As I go through, another read of Brene Brown's Gifts of Imperfection, each time I read it, something new hits me like a ton of bricks.


Today it was the concept that boundaries keep a person out of resentment, and hence leaves room to cultivate compassion.


Why? Because agreeing to do something out of obligation, and not because you really want to is inauthentic to yourself. You're doing it because on a subconscious level, you want to people-please, not offend, get them to like you, get them on your side, not cause drama etc etc.

Anything that feels inauthentic to you, feels draining. That's how you know its inauthentic. And anything that that drains you, will eventually completely empty you of your energy and vitality. Hence being inauthentic to yourself can never be sustainable.

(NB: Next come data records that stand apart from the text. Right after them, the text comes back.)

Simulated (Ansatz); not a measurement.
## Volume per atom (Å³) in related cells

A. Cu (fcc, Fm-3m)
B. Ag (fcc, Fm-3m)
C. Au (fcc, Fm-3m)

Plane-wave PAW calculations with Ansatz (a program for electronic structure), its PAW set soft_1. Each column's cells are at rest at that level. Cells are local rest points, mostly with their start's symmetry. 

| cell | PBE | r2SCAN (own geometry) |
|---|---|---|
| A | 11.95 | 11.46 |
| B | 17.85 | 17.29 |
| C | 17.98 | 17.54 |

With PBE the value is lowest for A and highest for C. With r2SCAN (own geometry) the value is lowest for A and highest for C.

Imagine your personal energy to be water in a cup. The more inauthentic practices you act on, or requests you follow, the more water drains from the cup. You'll have less to give others, you'll start feeling depleted yourself and you'll need to fill up your cup asap.


And just so you know, the water in the cup represents your energy and energy can be revitalised by self-compassion and self-love.


Ultimately, though, the energy needs to be stabilised (imagine the in-flow of water into the cup needs to be slow and steady and balance the slow-steady out-flow of water)


So how do you steady and slow the out flow of water from the cup? Through boundaries that are clear, consistent and serve to uphold your self-worth.


Boundaries that are steeped in self-worth and protection of your own energy.

Boundaries that serve to maintain peace and a steady pace.

Boundaries in the face of disappointing others, knowing that it's actually selfish of them to overimpose on you.

Boundaries that serve to keep energy flowing at a high frequency.

Boundaries set with the confidence that those that love you will honour your boundaries, and adjust to a new set of rules you have set.


If you don't set clear boundaries to protect your energy and vibration, you will resent the other person from emptying your cup. And they might not even mean to! They may not know you're doing it.